A George W. Bush-appointed federal judge on Tuesday ruled that President Trump's decision to rescind the Deferred Action for Childhood Arrivals program, known as DACA, "was unlawful and must be set aside."
U.S. District Judge John D. Bates in Washington became the third judge to rule against the White House's plans to end the program.
Judges William Alsup and Nicholas Garaufis, both Clinton appointees, had each issued injunctions earlier this year preventing the administration from terminating DACA based on its stated rationale that the Obama-era program was an illegal executive overreach.
Bates' decision does not hold that the Trump administration lacks the authority to rescind DACA. Rather, it holds that the administration's justification for ending the policy is insufficient under the Administrative Procedure Act, which states that courts “shall . . . hold unlawful and set aside agency action . . . found to be . . . arbitrary, capricious, an abuse of discretion, or otherwise not in accordance with law.”
In his ruling, Bates noted a "non-trivial" possibility that the administration would be able to remedy his concerns by providing an alternative rationale.
"Athough the substantive flaws in DACA’s rescission are curable in theory, the Department may face practical obstacles when attempting to remedy them," Bates wrote. "Nonetheless, there remains a 'nontrivial likelihood' that the agency could justify DACA’s rescission on remand."
"[T]here remains a 'nontrivial likelihood' that the agency could justify DACA’s rescission on remand."
But Bates' 60-page ruling was mostly bad news for the White House for now. It requires that immigration officials "accept and process new as well as renewal DACA applications" if the administration "cannot better explain its view that DACA is unlawful" within a 90-day stay period.
DACA allowed immigrants brought to the U.S. illegally as children, known as Dreamers, to stay and work legally under renewable permits. President Trump announced last year that he would end the program started by President Obama.
It was officially rescinded in March, but DHS is continuing to issue renewals because of the previous court orders.
Bates' underlying reasoning -- that Trump's decision to terminate DACA was impermissibly "arbitrary and capricious," lacking even a minimal coherent legal justification -- mirrors Alsup and Garaufis' judgment.
The White House's decision "was predicated primarily on its legal judgment that [DACA] was unlawful," Bates wrote. "That legal judgment was virtually unexplained, however, and so it cannot support the agency's decision."
But unlike Bates, Garaufis and Alsup had stopped short of ordering that the Trump administration also resume processing new DACA applicants, saying they could not show the same level of harm as existing beneficiaries.

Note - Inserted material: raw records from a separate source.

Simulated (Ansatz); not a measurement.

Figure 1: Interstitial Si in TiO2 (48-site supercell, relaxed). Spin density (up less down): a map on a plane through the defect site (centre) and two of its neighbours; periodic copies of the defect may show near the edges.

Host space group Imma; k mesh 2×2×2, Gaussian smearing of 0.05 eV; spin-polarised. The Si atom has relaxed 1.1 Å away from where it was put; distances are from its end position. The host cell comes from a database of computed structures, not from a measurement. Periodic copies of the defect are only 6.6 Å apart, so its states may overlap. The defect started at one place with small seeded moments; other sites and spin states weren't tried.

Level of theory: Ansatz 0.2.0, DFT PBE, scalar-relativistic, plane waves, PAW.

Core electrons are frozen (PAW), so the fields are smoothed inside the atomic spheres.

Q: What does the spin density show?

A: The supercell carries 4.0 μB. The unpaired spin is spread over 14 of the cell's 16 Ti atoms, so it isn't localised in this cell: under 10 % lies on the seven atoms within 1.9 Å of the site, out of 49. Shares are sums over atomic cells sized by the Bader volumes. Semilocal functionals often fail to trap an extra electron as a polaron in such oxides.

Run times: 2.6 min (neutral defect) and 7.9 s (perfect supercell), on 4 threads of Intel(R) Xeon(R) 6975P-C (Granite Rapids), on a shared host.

The court "cannot say that plaintiffs have demonstrated either that these individuals would be irreparably harmed without injunctive relief or that the balance of equities favors these individuals to the same extent it favors existing DACA beneficiaries," Garaufis wrote in February.
Bates' decision stays the proceedings until July 27, by which point both parties have to file a joint report "stating whether DHS has issued a new decision rescinding DACA and whether the parties contemplate the need for further proceedings in this case."
In a tweet responding to the ruling, the ACLU called the decision "a huge blow to the Trump administration's bottom line."
The civil rights group added: "DACA is constitutional, deal with it."